Bonzo Territory
April 11, 2022
The account at 1 Samuel 10:1-16 and 1 Samuel 19:19-24 on the goings on of prophets—both of these are weird. It isn’t easy to find material that explains it well….
unless we enter Bonzo territory.
Bonzo is an elder who follows me on social media so I try to make it worth his while by occasionally referring to him as “the worst speaker in the circuit, possibly the world.” Not to worry. He is actually a pretty good speaker and, as to my playful jabs, he says ‘keep them coming.’ He is not otherwise a large consumer of social media. Mostly he chimes in about golf.
Bonzo offered the best take on the golden piles from 1 Samual 6 that I have heard yet. Making the axis lords send golden images of their piles is just the ultimate example of Jehovah doing something “in style”—the ultimate humiliation of those who resolutely put their trust in false gods:
“So they asked: “What guilt offering should we send to him?” They said… ‘You should make images of your piles and images of your mice that are bringing the land to ruin, and you should honor the God of Israel. Perhaps he will lighten the weight of his hand that is on you and your god and your land.” (6:4-5)

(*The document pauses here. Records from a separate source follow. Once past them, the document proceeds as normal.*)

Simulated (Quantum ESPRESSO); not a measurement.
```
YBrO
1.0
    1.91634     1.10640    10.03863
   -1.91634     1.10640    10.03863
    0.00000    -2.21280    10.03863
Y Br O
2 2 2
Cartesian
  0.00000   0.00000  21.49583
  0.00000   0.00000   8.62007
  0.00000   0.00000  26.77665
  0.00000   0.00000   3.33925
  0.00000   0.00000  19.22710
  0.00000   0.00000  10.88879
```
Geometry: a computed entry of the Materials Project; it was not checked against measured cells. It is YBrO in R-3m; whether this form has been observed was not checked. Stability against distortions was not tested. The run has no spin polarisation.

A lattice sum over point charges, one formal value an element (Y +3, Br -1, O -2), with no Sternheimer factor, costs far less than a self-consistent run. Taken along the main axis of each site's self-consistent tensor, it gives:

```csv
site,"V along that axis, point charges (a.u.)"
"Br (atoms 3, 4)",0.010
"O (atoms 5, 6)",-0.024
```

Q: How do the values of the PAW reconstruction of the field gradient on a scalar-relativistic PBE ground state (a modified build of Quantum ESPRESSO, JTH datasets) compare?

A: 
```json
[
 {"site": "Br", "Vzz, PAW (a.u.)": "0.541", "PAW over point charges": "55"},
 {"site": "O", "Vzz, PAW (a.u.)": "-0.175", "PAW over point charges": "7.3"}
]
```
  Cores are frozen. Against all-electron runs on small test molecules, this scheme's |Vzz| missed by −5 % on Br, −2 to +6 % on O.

With that as complementary backdrop, I posed: “The question is whether he, with such a grasp of biblical realism, will begin ‘behaving as a prophet’ after consideration of 1 Samuel 19:24”. That’s the verse about Saul taking off all his clothes. I watched Bonzo carefully during that Zoom meeting and he commendably refrained from that course, unless it happened when he turned his video off.
It is he, too, who framed David and Saul’s little spat as a function of currying favor with the ladies. “The women would come out from all the cities of Israel [all the women—“not just his mom and sisters,” he said] with song and dances to meet King Saul with tambourines, with rejoicing, and with lutes. [They] would sing: “Saul has struck down his thousands, And David his tens of thousands.” Saul became very angry, and this song displeased him…. (1 Samuel 18:7-8)
This is why every time I see a Philistine, I beat him up. I do it only to impress the ladies. If it worked then it should work now—just like it did for Will Smith.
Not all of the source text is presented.